There are many aspects of building general-purpose interfaces between Squeak and external facilities that are outside of the scope of a basic 9-page introduction, and are left out here.
Comments are invited; please send them to stp@create.ucsb.edu.
Please note that if lots of us start writing random and not-really-well-motivated primitives we won't be able to share any code at all any more. The namespace of primitives is limited; there is no formal mechanism for managing that space with multiple primitive-writers; and merging two virtual machines with different primitive extensions can be a *real* pain. Do not do this lightly.
For the purposes of this example, I'll take a method from the Siren/Squeak MIDI I/O interface. This is the input primitive that reads a MIDI data packet from the OS-level driver. The details are moot for this presentation.
I have a class MIDIPacket that has inst. vars. as shown in the following definition.
Object subclass: #MIDIPacket instanceVariableNames: 'length time flags data ' ...
The first three inst. vars. are integers, the last is a ByteArray (which is pre-allocated to 3 bytes--the max size of normal MIDI messages [system exclusive packets are handled specially]).
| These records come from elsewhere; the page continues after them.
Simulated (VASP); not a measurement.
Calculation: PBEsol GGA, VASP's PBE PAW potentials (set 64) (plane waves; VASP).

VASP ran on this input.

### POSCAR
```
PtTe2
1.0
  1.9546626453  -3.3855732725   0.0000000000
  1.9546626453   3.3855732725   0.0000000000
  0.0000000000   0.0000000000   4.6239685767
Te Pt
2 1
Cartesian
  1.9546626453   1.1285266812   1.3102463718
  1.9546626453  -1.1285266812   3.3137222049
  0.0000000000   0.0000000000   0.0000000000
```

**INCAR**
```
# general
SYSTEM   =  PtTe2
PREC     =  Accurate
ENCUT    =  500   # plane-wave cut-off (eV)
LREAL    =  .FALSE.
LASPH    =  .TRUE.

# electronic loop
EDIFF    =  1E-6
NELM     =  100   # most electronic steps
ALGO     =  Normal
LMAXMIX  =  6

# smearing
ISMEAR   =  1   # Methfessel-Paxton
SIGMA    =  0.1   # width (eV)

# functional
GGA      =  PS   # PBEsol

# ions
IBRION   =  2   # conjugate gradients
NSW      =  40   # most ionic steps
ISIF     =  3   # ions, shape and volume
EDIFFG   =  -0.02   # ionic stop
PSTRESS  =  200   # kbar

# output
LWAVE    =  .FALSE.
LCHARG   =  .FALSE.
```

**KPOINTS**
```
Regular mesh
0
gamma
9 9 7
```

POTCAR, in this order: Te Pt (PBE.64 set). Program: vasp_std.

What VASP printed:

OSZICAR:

The primitive will live in class PrimMIDIPort and will take a MIDIPacket and pass it down to the VM, who will fill it in with data read from the MIDI driver. The primitive returns the number of bytes read (the length inst. var. of the packet). Since the primitive does not use the state of its receiver, it could be put in just about any class. The argument is the important component.
So, the primitive method will look like,
PrimMIDIPort >> primReadPacket: packet data: data
I pass the packet object and the data byte array separately for simplicity of the C code and for flexibility (in case I decide to split them into two Smalltalk objects in the future). It's also easier to decompose an object in Smalltalk than it is in C.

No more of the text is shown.